"To be a council member, it's like being mayor of someone's neighborhood," Teddy Davis explains to me. Each council member represents 250,000 people, though perhaps less than ten percent will vote in a race for who gets to decide what happens to the land in their neighborhood. Davis is running for City Council for the 4th District, which spans a wide swath of Hollywood to Sherman Oaks, because as a native to the area he sees how he can apply the insight acquired working in L.A. City Hall and in D.C. covering politics for ABC. "I love how immediate and impactful it can be, right where people live."
At a time when development in Hollywood is rampant while infrastructure crumbles, having a voice in what happens to your community in Los Angeles can seem impossible. Having just released a documentary on an Ohio candidate that refused PAC money and party funds, I was struck to learn about a clean-money candidate in my own district. Davis explains, "I don't support the Manhattan-ization of Hollywood," and has such turned down money from real estate developers, even returning six thousand dollars in contributions. He also takes this stand with campaign cash from LADWP, which has refused to account for over $40 million of the city's money spent.
Running a campaign is a lengthy process with constant costs, no matter the office. At a time when most Americans agree overwhelmingly that money has too much influence in politics, it can deter citizens from stepping up to serve their community, and allow vanity candidates to dilute the discourse and lose broader interest in elections. Davis is just one candidate in L.A. who is taking advantage of the matching funds system aimed at reducing big money's role in our government.

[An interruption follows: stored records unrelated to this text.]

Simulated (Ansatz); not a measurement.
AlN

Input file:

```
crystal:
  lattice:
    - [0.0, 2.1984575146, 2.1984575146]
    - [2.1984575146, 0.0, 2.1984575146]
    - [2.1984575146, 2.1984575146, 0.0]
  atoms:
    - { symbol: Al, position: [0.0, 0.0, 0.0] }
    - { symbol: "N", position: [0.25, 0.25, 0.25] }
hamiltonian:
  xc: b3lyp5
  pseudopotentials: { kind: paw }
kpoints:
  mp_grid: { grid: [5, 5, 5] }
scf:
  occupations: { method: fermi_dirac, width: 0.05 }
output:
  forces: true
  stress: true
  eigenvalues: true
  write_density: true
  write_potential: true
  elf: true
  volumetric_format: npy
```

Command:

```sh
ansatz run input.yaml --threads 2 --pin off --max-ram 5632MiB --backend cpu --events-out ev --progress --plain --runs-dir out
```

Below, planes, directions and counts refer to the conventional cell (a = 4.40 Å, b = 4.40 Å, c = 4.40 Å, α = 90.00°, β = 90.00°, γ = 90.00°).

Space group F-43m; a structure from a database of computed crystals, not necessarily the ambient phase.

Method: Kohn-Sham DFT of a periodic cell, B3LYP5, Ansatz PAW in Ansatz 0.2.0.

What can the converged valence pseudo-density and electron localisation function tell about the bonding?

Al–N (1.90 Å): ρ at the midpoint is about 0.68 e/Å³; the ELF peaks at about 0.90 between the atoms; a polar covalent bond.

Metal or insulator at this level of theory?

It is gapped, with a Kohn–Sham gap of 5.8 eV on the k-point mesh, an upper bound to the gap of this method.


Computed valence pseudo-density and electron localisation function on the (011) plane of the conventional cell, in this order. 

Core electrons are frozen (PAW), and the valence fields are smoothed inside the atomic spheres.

In the 1990s, Los Angeles ushered in a 2 to 1 matching funds system for candidates running for Mayor, City Attorney, Controller, or one of the 15 seats on L.A. City Council. This matching meant that if a citizen in the district contributed twenty bucks, the public funds system would then contribute double that amount, an additional forty, so that the candidate then has sixty bucks to spend on their campaign. In the coming year, the City Ethics Commission is expected to raise that amount to 6 to 1 matching. This form of public-backed campaign finance recognizes that corruption begins around the need for money, and that the public interest is served when candidates are focused on the public's interests, not the wealthiest few that can bankroll a campaign like a business investment.
Davis continues, "What you want really in a democracy is for everyone's voice to matter just as much as the next person's. And right now what we have is the ability for some people to give big sums of money, and they end up with an outsized influence on our system. And that's not what it's supposed to be. It's really supposed to be about everyone who wants to participate having an equal chance to influence their government."